The overall trend gives us further causes for concern. Whereas Malaysian FDI inflows have been generally flat since the late 1990s, our neighbours in the region are showing more dramatic percent increases.
If we look at the domestic data we find more cause for concern. Singapore, Taiwan, and South Korea, once our peers in terms of economic activity, have long since surpassed us, and in all three cases at alarming rates.
Our labour force is unable to compete with those of our neighbours, yet another reason why foreign corporations have taken their investment dollars to neighbouring countries. In spite of this, our government has done very little to improve the quality of education that our citizens receive in the university system and has not provided additional job-training programs and initiatives that will ultimately attract the outside investors.
Our judiciary is and is seen to be compromised. Few Malaysians believe our system works and members of the international community know that when they do business in Malaysia they must proceed with extreme caution. In fact, many have opted to litigate disputes in Singapore and Hong Kong knowing full well that the deck is stacked against them here. The possibility of facing a biased and corrupt judiciary in a country that already shows little respect for the rule of law is a red flag that will dissuade most international corporations from planting roots here, particularly when there are significantly better options in the region.
So there should be no illusion about the state of our competitiveness in the region, and anyone who claims otherwise is using smoke and mirrors to divert the peoples' attention from reality.
9. Imran Imtiaz Shah Yacob: I put it to you that you have practised restraint in your criticisms of the Honourable Prime Minister of Malaysia despite attacking the establishment at large. What do you have to say to that?
Anwar Ibrahim: The Prime Minister and I are from the same state in Malaysia and our localities were not far from each other’s. Growing up, our parents were friends.
With those family ties reaching back several decades and each of us coming from localities where people are imbued in such a way that feeling counts for more than rational thought. My criticism of the government in general and Prime Minister Badawi in particular are confined to questions of policy and the failure of our current leaders to honour promises and commitments they have made to the people.
Abdullah’s four years in power had a bright beginning, followed by a period of stutter, drift and vacillation. The platform on which he arrived in 2003 has now virtually collapsed in a miscellany of earnestly stated intention papering over botched action and implementation, and riddled with the excesses of corruption, nepotism, and political in-fighting.

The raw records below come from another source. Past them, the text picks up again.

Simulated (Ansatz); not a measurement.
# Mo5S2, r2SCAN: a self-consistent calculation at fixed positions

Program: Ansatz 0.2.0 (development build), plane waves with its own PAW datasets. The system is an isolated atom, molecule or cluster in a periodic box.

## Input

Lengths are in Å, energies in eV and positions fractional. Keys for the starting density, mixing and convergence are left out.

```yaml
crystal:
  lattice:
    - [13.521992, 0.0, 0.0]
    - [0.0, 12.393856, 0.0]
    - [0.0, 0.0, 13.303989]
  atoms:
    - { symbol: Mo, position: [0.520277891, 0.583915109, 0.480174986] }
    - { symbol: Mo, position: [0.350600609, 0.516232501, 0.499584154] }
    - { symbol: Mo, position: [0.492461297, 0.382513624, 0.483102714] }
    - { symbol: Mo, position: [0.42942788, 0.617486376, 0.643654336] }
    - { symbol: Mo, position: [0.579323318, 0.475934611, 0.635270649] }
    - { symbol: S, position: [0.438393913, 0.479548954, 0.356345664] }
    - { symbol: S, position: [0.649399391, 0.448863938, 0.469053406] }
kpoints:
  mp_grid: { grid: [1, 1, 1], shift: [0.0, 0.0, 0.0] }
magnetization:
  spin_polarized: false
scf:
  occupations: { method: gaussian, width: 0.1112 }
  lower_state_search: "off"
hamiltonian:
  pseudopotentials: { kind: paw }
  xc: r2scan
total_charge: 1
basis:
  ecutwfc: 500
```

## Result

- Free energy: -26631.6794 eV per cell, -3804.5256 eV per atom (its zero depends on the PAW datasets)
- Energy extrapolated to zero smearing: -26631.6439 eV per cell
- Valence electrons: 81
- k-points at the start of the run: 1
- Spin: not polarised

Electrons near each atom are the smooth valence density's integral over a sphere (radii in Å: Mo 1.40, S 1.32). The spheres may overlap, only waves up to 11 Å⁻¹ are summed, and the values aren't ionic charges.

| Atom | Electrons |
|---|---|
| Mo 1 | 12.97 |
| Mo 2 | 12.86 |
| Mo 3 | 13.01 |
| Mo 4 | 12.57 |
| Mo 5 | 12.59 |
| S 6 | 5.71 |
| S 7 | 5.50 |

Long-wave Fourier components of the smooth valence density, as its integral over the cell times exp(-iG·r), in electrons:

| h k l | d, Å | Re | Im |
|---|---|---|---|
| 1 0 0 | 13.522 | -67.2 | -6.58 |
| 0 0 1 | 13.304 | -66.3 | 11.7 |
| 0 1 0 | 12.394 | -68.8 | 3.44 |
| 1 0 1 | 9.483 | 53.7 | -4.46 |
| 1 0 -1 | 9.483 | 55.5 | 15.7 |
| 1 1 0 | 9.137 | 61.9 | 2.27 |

The upshot is that Abdullah’s Administration has become one in which there is strong speculation he is not really in charge. He is viewed as weak and indecisive and in some quarters not as clean as he is made out to be. Give it a little more time and even those Malays in our localities who would frown upon my criticism against him will now say that his grace period is over and it’s open season.
10. Imran Imtiaz Shah Yacob: Do you have a message for the Honourable Prime Minister at this stage of impending elections?
Anwar Ibrahim: This month marks the beginning of Mr. Badawi’s fourth year as Prime Minister. When he entered office he made promises to the people and thus far it can be reasonably argued that none of those promises have been kept. His party is beginning to plant the seeds of another great ruse on the Malaysian people. The Vision 2020 heralded by the previous Prime Minister is being extended to Vision 2057. Our people must wait another generation.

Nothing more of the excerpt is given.